Does travel conquer fear? What an interesting sentiment.
If you’ve followed me for a bit (or have talked to me), you’ll know that my blog’s goal is to be relatable, realistic….and funny. I think I have a solid handle on the funny part (okay, that’s debatable), so I’d like to focus more on being completely real and open.
Fear can come in many forms:
Whether you’re outright terrified, as in hell to the N-O am I ever doing that!, or a mild uneasy feeling when you think you have a bug crawling on you (but it’s just your hair, phew, what a relief).
People have often asked me, “but aren’t you afraid?” And sometimes, I feel that’s a difficult question to answer. I’m afraid of many things. I’m afraid of falling. I’m definitely “hell to the N-O” afraid of spiders. Even a small one that’s far away. I’ll scream bloody murder if there’s one dangling in front of my face. I’m afraid of horror/gory movies. No joke, it’s to the point where I’ll cry, not be able to walk myself out to the car (if at night), and have nightmares Even if I watch it during broad daylight and watch cartoons afterwards. NO WAY.
I’m afraid of being kidnapped and left for dead in the middle of the woods. I’m afraid of my family dying before me at an early age. I’m afraid of what could possibly be around the corner in the dead of night (even if there’s nothing there..I’m scared). I’m mildly afraid of marriage, because what if it ends in heartbreak, misery, anger, spite…all of the above?
I’m VERY afraid of the unknown, my future, and not knowing what’s going to happen next. I can be spontaneous, but believe me, it’s a calculated level of spontaneity. But… what is living if I let these fears control me?
If you’ve read my about section, or know a little of what I’ve done in the past. I love a good adrenaline rush, and I went skydiving at the age of 18. “But you’re afraid of falling!? Makes no sense.” The particular adrenaline-inducing activities that I choose, in my mind, have that calculated level of spontaneity and risk to them. For instance, I went tandem skydiving. A.K.A I was strapped to some guy’s chest. Some guy who does this for a living. A professional with YEARS worth of knowledge. But if I let my fear control me, I never would’ve experience what I consider one of the best moments of my life. Why would I let my fear of falling keep me from living my life?
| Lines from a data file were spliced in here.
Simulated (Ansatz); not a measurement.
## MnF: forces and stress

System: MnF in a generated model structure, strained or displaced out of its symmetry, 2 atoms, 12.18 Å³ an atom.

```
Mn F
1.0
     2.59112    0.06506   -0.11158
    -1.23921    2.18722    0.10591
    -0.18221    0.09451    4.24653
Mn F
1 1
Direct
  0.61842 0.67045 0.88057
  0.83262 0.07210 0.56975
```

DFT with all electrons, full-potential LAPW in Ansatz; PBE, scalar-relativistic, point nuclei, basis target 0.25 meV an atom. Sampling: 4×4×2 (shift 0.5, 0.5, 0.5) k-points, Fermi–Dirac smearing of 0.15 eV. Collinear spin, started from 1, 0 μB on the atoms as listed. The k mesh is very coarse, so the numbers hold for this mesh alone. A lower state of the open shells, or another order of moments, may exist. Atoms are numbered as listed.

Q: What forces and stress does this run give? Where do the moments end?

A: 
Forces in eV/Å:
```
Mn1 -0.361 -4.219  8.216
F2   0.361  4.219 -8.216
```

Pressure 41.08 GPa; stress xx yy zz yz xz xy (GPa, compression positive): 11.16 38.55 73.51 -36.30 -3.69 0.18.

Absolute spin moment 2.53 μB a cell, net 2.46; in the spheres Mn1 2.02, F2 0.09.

I believe the same thing goes for traveling. If you simply don’t enjoy traveling (something I may never understand..), that’s one completely unrelated aspect. BUT. If you don’t travel because of fear, think of all the beauty you’re preventing yourself from seeing, and the opportunities you’re holding yourself back from experiencing.
I’m not saying I’m better than anyone because I do have my own travel-related fears. (Note: fear of visiting a dangerous place, similar to a war zone is not what I’m going to discuss. Politics/war is a topic that I genuinely don’t feel qualified to discuss.)
Let me be transparent for you: The idea of visiting a majority of African countries gives me a general feeling of uneasiness. Some countries scare me a little more than others. The Amazonian jungle is another destination that though I’d LOVE to experience, and I love reading about the interesting creatures….there are still many more creatures in the Amazon that downright scare me. Nonetheless, if an opportunity presents itself to volunteer in an African country, or to go with a group to tour the Amazon and cities nearby, you better believe I’m going make a hard effort to put my big girl panties on, and research these destinations. The bugs and creatures in Australia that I’ve seen in videos floating around Facebook downright give me the heebie jeebies, and I’m 100% positive I’d cry if I saw a spider the size of a cat. Is that going to stop me from wanting (and eventually going) to visit Australia and see that beautiful country? NO. Though I wouldn’t want to meet a cat-sized spider face to face, the general idea makes my nerdy self think, “How COOL is it that we live on a planet with so many diverse and interesting creatures?”
I have an absolute fear of going to new places by myself. I’m easily lost, and when I’m lost, I get frustrated and I panic. I don’t do well under pressure and I’m the WORST problem-solver in a situation like that. Nevertheless, I absolutely adore the idea of solo-travel, and it’s a MUST on my list. I think there is so much I can learn by visiting a place by myself. I may not be ready for it at the age of 23, and I may not do my first “solo-travel” experience outside of the country, but I’ll be damned if I let this fear keep me from such an awesome experience. I believe the more you get comfortable with something that pushes the boundary of your fears, the less scary a situation will be.
Does travel conquer fear? In a sense, I suppose it does. What I believe truly defeats our fears…. Knowledge. Travel does have its hand in the process, as traveling provides us opportunities to conquer our fears and enhance our problem solving skills.
How do you choose to conquer your fears? Does traveling help you in any way?